More than meets the eye?
In fact, there is some idea that the GMO issue is something of a red herring, produced to provide an excuse for cancellations in the face of over-purchasing.
"Trade is wondering if China's detection of unapproved US GMO corn is connected to their record corn harvest and the reduced offtake of compound feed and corn starch," Richard Feltes at Chicago broker RJ O'Brien said.
He quoted a comment from an "informed US observer" recently returned from China, who described the MIR 162 issue as "more complex than wire stories suggest".
Ethanol output falls
Still, that was not all that corn bulls had to worry about.
Official data showed US ethanol production falling 14,000 barrels a day last week to 913,000 barrels a day, a fall deemed by Mr Holaday "surprising given the strong ethanol margins".
He added: "There was a very small increase in ethanol inventories" too, by 102,000 barrels to 15.12m barrels, "but they are certainly not burdensome".
'Price declines may be over'
Nonetheless, corn markets were settled by another strong performance by ethanol futures, which for January delivery soared 5.6% to $1,861 a gallon for January delivery, a four month closing high.

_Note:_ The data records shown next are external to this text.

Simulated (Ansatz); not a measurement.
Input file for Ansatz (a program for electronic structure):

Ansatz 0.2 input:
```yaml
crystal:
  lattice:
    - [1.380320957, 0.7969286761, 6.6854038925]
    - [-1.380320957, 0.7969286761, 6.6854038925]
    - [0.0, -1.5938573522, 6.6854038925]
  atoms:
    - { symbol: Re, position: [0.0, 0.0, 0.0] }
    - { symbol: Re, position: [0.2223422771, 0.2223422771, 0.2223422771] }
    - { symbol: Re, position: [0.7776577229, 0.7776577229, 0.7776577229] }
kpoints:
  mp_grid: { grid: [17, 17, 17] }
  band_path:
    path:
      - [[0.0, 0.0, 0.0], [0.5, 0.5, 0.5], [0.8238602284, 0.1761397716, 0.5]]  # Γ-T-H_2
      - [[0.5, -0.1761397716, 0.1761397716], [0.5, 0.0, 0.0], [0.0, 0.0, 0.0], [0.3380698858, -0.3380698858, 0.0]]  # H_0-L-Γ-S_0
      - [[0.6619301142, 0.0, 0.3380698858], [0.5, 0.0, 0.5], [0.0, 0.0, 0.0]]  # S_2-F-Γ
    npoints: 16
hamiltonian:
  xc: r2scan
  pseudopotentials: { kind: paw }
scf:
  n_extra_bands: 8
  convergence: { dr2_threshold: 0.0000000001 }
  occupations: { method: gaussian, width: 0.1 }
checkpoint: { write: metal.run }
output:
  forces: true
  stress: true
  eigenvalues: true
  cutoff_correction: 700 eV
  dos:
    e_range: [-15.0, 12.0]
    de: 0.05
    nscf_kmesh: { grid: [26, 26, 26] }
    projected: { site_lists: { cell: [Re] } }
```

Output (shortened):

The jump also brought the contract its first finish above its 200-day moving average in more than a year.
And, also on the corn demand side, Mexico purchased 167,750 tonnes of US supplies, of which 132,600 tonnes was for the current marketing year.
Furthermore, "some analysts and traders are speculating that the recent price declines may be over in the short term as corn was able to change the trend yesterday and move through important moving averages," US Commodities said.
The Iowa-based broker said that it "remains supply bearish but will turn positive in the short run" on corn prices.
'Big production numbers'
However, wheat was not so lucky, in part through the release of short corn-long wheat spreads taken out earlier this year, and which has proven a profitable bet – but may prove less of a winner after some stunning Canadian data.
Canada upgraded its wheat harvest by a mammoth 4.5m tonnes to 37.5m tonnes, setting a record by a distance, and far bigger than the 33.8m-tonne figure that investors were expecting.
The canola crop was also lifted by far more than analysts had expected (16.9m tonnes) to a record 18.0m tonnes.
"All the numbers were negative to world fundamentals. These are big production numbers out of Canada," Country Futures' Mr Holaday said.
Factor in an upgrade on Tuesday by Australia to its wheat crop, and that means that the world has added some 2m tonnes of canola and more than 6m tonnes of wheat in the last 48 hours.
While wheat stood firm in the last session, it buckled on Wednesday, dropping 0.9% to $6.61 ¾ a bushel in Chicago for March delivery, coming close to surrendering its 10-day and 20-day moving averages again.
As an extra negative fears eased a bit about the cold snap threatening US winter wheat seedlings, particularly in Plains hard red winter wheat country.
"Bitter cold temperatures are threatening winter wheat areas. The cold temperatures are expected into next week moving east," US Commodities noted.
However, weather service MDA said that snow cover is increasing in the likes of Nebraska and Colorado, building protection from the cold, and meaning that "any winterkill should be rather spotty".
Kansas hard red winter wheat for March fell faster its Chicago soft red winter wheat peer, down 1.0% to $7.11 ½ a bushel.
'Six soybean cargos have been cancelled'
The huge jump in Canada's canola estimate might have been expected to spread through the oilseeds complex and undermine soybeans too.
Certainly, Winnipeg canola for dropped 0.4% to Can$480.40 a tonne for January delivery, a seven week low for a spot contract.
Furthermore, soybeans face concerns that China's habit for cancelling cargos will spread to the oilseed too.
"Rumours circulate that up to six soybean cargos have been cancelled by China, with more possible," CHS Hedging said.
Benson Quinn Commodities said: "There is talk of China trying to washout purchases of US soybeans."
At Allendale, Paul Georgy echoed such talk, saying that "traders have been shying away from buying nearby soybean futures as there is concern that China may cancel some cargoes".
However, he added that "our research suggests they could but probably not for several weeks", given that the rival South American crops are not yet in the bag.
"China will likely wait until they are more confident that South America has a bean crop," Mr Georgy said.
With US cash markets remaining firm, and soymeal ticking higher, that gave investors confidence to lift Chicago's January contract by 0.7% to $13.28 a bushel.